It’s cold. It’s icy. It’s frosty. Looking through the kitchen window, the world outside is being covered by a blanket of white. I’m in here and it’s warm.
Snow days are the best days to bake. When you are not able to go anywhere, apart from a walk in the snow. Then getting home, having a cup of tea and enjoying a slice of cake. This is the cake to come into from the cold.

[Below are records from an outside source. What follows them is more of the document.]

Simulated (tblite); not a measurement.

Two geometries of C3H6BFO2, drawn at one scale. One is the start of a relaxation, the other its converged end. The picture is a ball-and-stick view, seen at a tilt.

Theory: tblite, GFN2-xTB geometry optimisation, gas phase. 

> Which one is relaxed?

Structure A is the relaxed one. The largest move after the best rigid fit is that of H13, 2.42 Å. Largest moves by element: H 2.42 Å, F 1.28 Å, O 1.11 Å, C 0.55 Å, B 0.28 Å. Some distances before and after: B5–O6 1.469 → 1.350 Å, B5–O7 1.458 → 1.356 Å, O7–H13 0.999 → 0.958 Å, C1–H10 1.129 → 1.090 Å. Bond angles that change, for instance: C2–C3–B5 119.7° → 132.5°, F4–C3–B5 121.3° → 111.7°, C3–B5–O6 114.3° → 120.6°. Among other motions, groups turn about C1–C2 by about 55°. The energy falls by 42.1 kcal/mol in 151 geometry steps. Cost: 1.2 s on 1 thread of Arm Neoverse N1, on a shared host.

This is a soft sponge, that is lovely and moist. There is not a strong taste of the marmalade, just a subtle hint. The orange bringing the summer to you on a cold day. The icing is thin, and set’s crisp. Make it once, you will make it again.
Frosted Marmalade Cake
Serves 8 - Adapted from Nigel Slater’s Kitchen Diaries
:: 175g Butter :: 175g Golden Unrefined Caster Sugar :: large Orange :: 3 large Eggs :: 75g Seville Orange Marmalade :: 175g Self-Raising Flour
For the frosting:
:: 100g Icing Sugar :: 2 tbsp Orange Juice
Pre-heat the oven to 180C/Gas 4. Line your loaf time ready. Place your butter and sugar into a bowl and beat until they are pale and fluffy. Crack the eggs into a separate bowl and lightly beat them with a fork. Then a little at a time add the eggs, beating well each time you add some. Add the marmalade and finely grated zest from the orange. Beat again thoroughly.
Using a large metal spoon fold in the flour. Be slow and firm but careful until all the flour is incorporated. Then stir in the juice from half the orange. Spoon the mixture into your tin, using a spatula remove any last bits of mixture from the bowl. Gently smooth the top and bake in the oven for 40 minutes. Using a skewer, check 5 minutes before the time is up. Leave the cake to cool in the tin, and then place on a wire rack. The cake will sink a little – don’t panic it is supposed to.
To make the icing, sift the icing sugar and mix it with as much of the orange juice as you need to, until it is smooth with a slightly runny consistency. Drizzle the icing over the cake, so that it runs down the side. Leave to set, then enjoy.